Middle Cyclone


Neko Case is interested in the elemental on her new album, Middle Cyclone. Let's start with the title song--it's not the only song that refers to tornadoes. The album kicks off with "This Tornado Loves You," in which she sings from the point of the view of the storm: "My love I am the speed of sound/I left them motherless, fatherless/their souls dangling inside-out from their mouths/but it's never enough--I want you." This is the opening track, which sets the stage for a wondrous experience, albeit a dark one.

Then comes "People Got a Lotta Nerve," which is about man-eating fish: "You know they call them killer whales?/But you seem surprised when it pinned you down/To the bottom of of the tank/where you you can't turn around/It took half your leg and both your lungs." If we haven't gotten the point, she sums it up in "I'm An Animal."

Nature is both a threat to man and also a nurturer, as Case includes a cover of the song "Never Turn Your Back on Mother Earth." The last song on the record, "Red Tide," ends things rather ambiguously: "The clouds say hush/but the chainsaws mush on/Through the cluster and Columbia/Salty tentacles shrink in the sun/But the red tide is over/The mollusks they have won."

The other theme on this record is the midwest. Case did live in Chicago for a while, but she's not really a native. It is therefore somewhat remarkable that she nails the plains sound. After all, the swath from Michigan to Texas is also known as tornado alley, and this record is like a tornado--strangely and terrifyingly beautiful. This is the midwest of John Dillinger, In Cold Blood, and Virgil Starkweather, not Grant Wood. Consider the opening of "The Pharaohs:" "We were married in the mirrored hall when I was sixteen/You spoke the words 'I love girls in white leather jackets'/That was good enough for me." Or the masterpiece of this record, "Prison Girls," which is like a Cormac McCarthy novel set to music: "Who am I tonight?/My hotel room won't remember me/From darkness enter prison girls/Pushing mops and kicking pails/Now's my chance, I clasp my chest/And declare unto my audience/'I love your long shadows and your gunpowder eyes.'" These lyrics are accompanied by a sinister guitar riff by Paul Rigby. Brilliant.

Musically, Case continues to break away from her alt-country tag. Frankly, I can't think of what to call her style, it's somewhat unto itself. Her voice is singular. She likens it to a siren; I'm reminded of the sound those tubes that are swung in arcs make. She would make a great Annie Oakley in Annie Get Your Gun.

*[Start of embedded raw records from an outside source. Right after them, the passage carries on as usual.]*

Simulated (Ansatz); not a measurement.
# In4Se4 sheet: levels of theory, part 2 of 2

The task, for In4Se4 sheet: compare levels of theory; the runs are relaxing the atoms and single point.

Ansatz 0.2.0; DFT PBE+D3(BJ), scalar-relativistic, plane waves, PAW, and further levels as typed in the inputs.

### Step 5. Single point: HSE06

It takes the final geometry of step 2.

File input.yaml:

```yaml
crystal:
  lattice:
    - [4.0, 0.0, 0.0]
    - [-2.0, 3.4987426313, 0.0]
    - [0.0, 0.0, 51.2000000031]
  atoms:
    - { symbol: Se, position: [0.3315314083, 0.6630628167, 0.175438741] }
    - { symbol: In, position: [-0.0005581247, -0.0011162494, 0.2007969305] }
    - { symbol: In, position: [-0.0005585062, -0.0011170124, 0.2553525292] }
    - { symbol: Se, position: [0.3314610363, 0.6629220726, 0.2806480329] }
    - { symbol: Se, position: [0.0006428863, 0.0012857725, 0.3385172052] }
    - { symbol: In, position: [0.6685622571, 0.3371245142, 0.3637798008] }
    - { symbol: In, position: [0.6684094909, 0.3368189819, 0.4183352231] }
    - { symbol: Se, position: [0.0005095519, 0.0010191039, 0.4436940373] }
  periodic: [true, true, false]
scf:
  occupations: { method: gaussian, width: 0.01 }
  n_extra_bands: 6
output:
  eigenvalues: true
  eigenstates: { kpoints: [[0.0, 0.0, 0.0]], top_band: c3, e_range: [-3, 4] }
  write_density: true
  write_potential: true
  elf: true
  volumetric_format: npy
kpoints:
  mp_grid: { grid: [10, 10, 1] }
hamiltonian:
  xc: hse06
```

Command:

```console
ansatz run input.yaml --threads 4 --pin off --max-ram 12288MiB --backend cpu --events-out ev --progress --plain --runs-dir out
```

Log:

Neko Case is a wonderful original, and this album has grown on me and won't leave. And that's a good thing. I do however, question her putting a thirty-minute plus track at the end that is only the sound of crickets chirping. I'm not sure if this is to mess up those who would play it on a shuffle mode, or maybe it's for those who are listening to the record before they go to sleep, and the track serves as white noise to help them nod off. And how fucking cool is that album cover?